Nov. 2, 2023Updated 1:10 p.m. ET
This past Saturday morning, Bilal Mohammad Saleh, a Palestinian sidewalk vendor of sage and thyme, went out with his family to pick olives.
It’s olive harvesting season in the West Bank and Mr. Saleh was helping pluck the fruit from the gnarled trees that his family has owned for generations.
Then, four armed Jewish settlers showed up, witnesses said. They started yelling, and the olive pickers stopped what they were doing and began to run.
But Mr. Saleh forgot his phone.
“I’ll be right back,” he told his wife.
Two gunshots rang out, and in an instant, Mr. Saleh, who was known for his love of fresh leaves and being a fun dad, was face down in the olive grove, dead.
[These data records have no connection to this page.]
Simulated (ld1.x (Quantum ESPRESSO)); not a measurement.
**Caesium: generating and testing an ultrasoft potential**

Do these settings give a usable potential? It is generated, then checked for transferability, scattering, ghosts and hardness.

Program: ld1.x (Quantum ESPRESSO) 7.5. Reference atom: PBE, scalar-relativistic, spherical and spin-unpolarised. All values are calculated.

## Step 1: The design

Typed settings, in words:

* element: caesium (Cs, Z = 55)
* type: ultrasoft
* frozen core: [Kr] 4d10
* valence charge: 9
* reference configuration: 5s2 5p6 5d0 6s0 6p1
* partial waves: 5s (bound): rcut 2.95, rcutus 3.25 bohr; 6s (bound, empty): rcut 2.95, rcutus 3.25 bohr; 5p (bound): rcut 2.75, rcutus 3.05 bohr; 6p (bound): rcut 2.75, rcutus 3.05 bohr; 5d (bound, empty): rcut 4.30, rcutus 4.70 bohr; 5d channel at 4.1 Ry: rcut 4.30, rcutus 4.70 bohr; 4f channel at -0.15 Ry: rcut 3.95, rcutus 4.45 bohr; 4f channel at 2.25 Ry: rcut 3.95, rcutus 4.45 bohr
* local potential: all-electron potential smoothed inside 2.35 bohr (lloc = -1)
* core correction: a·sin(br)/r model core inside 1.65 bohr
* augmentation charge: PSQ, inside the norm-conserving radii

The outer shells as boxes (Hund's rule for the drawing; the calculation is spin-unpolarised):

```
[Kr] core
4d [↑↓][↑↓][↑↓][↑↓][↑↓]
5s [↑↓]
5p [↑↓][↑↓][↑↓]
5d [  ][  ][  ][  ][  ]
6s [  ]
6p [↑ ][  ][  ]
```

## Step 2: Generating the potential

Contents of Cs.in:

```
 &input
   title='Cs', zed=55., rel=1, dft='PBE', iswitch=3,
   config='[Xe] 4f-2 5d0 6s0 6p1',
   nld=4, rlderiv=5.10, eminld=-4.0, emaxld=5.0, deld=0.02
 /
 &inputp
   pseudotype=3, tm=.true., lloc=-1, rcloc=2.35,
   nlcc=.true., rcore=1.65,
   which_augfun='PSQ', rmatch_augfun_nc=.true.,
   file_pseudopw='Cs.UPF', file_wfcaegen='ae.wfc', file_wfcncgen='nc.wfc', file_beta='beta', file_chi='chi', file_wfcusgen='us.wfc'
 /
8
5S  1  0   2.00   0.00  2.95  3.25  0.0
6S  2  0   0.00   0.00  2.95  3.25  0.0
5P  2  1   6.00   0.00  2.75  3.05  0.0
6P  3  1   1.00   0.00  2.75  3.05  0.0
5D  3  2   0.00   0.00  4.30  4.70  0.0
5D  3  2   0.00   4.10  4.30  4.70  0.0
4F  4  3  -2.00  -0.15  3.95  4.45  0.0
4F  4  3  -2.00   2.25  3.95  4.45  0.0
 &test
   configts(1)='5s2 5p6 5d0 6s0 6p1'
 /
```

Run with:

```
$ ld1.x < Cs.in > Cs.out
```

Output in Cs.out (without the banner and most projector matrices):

While the world’s attention has fallen on Gaza, violence in the West Bank, a much bigger and more complex Palestinian-majority area, is hitting its highest levels in years.
Some of the specific incidents, like the killing in the olive grove, reflect a longstanding problem in the West Bank that has gotten much worse since the Oct. 7 terrorist attacks: Heavily armed settler extremists have operated with impunity for years, many Palestinians say, and now their assaults are becoming bolder, deadlier and nonstop.